Both of appellant's sons were developmentally delayed when they were removed from her care. Both were placed in the same foster home and have adjusted well. The foster parents help the children to participate in an Early Intervention program where William has made great progress in his speech and movement. According to the report of the guardian ad litem, Charles appears to be in the normal developmental stage for his age. The children's guardian recommended that permanent custody be awarded to LCCS so that Charles and William could have a stable environment.
Upon a review of the foregoing, we find that clear and convincing evidence was offered to support a finding that Charles and William could not be placed with their mother within a reasonable time or should not be placed with their mother and that it is in the best interests of these children to award permanent custody to the LCCS. Accordingly, we agree with the assessment of counsel that the sole arguable issue raised lacks merit.

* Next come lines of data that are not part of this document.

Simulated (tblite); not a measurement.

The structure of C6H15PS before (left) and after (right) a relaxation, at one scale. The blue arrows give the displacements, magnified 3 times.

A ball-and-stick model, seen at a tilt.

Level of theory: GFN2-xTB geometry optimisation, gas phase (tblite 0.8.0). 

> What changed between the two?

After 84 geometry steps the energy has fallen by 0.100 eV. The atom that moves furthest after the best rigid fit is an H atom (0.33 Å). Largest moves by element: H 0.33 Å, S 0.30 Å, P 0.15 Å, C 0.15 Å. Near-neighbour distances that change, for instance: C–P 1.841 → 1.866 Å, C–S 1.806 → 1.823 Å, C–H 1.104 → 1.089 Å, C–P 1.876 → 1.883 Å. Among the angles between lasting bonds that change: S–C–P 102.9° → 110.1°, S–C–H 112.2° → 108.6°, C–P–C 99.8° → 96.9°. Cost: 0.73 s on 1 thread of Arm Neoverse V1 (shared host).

In addition to considering the proposed assignment of error, we have thoroughly reviewed the record in this matter and have failed to find any prejudicial error or infringement of appellant's constitutional rights in the proceedings before the trial court. Furthermore, appellant was provided with an opportunity to file her own brief, but failed to do so. Therefore, we conclude that this appeal is without merit and wholly frivolous. Appellate counsel's motion to withdraw is found well-taken and is, hereby, granted. The judgment of the Lucas County Court of Common Pleas, Juvenile Division, is affirmed. Appellant is ordered to pay the court costs of this appeal.
Melvin L. Resnick, J., James R. Sherck, J. Richard W. Knepper,P.J., JUDGES CONCUR.In the Matter of Charles S. and William S. L-99-1364
__________________________ Resnick, M. L., J.
1 The parental rights of Charles S., the children's father, were also terminated. He did not appeal the grant of permanent custody to LCCS. Therefore, we shall not discuss the proceedings below as they relate to him.